From a non-European perspective this looks like Western-centred arrogance. European Jews and Brits lecturing non-European Jews about not being soft on the Arabs and their terrible anti-Jewish prejudices.
The Atzmonites are not entirely wrong either. Insofar as they are sceptical about the Holocaust, which some are more than others, they are of course wrong as the Brarites also noted.
But some of the other things they say about the Israel lobby in the West are much closer to reality. Atzmon’s division of Jews into different categories based on the embrace or otherwise of identity politics is not ‘anti-semitic’ at all, but almost exactly analogous to a pretty mainstream understanding of the (in some ways) similar phenonemon of political Islam. (See my article on Political Islam and ‘Jewish Identity Politics’)

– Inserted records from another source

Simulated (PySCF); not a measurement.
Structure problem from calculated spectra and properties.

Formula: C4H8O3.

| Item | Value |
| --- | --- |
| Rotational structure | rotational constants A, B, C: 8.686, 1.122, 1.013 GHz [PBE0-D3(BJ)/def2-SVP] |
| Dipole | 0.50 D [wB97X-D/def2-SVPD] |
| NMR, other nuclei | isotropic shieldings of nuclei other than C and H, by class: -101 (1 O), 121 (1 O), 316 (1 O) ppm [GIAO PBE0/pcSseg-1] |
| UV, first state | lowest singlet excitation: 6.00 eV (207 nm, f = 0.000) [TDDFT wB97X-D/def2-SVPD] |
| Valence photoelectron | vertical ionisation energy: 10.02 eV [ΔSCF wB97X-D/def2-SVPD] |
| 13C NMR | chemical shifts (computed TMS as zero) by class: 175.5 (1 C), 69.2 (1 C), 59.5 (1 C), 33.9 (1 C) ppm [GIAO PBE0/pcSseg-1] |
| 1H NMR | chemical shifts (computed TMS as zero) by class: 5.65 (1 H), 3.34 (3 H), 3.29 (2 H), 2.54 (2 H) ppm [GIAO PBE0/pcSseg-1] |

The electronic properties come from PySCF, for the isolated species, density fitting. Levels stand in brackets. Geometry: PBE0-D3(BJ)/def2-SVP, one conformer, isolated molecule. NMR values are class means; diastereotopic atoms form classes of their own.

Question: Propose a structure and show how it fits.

Another point, being as these people are not fascists or Nazis, but mainly Jews and other sincere Palestinian supporters.
Is it only being badly wrong on the Jewish Holocaust that is grounds for chucking people out of the Palestine movement, or is it the same for other similar events as well? Like the Armenian genocide? Note that the French bourgeoisie is just in the process of banning denial of this event also.
Is anyone who supports the Turkish government’s views on this to be chucked out and shunned? Or is the Jewish genocide ‘special’, despite the disclaimers?
Because if people take this to its logical conclusion, they are going to have rather a hard time not just with many Palestinians – particularly Hamas supporters – and some of their Jewish supporters. But a big problem with many other Arabs, not to mention Turks as well. Given as the Turkish government has quite a lot of authority among those oppressed by Israel at the moment, this is not smart.
Don’t kid yourself that these people are ‘isolated’. The Brarities are not stupid when it comes to non-European politics, their stance says otherwise. This is another example of the British left shooting itself in the foot.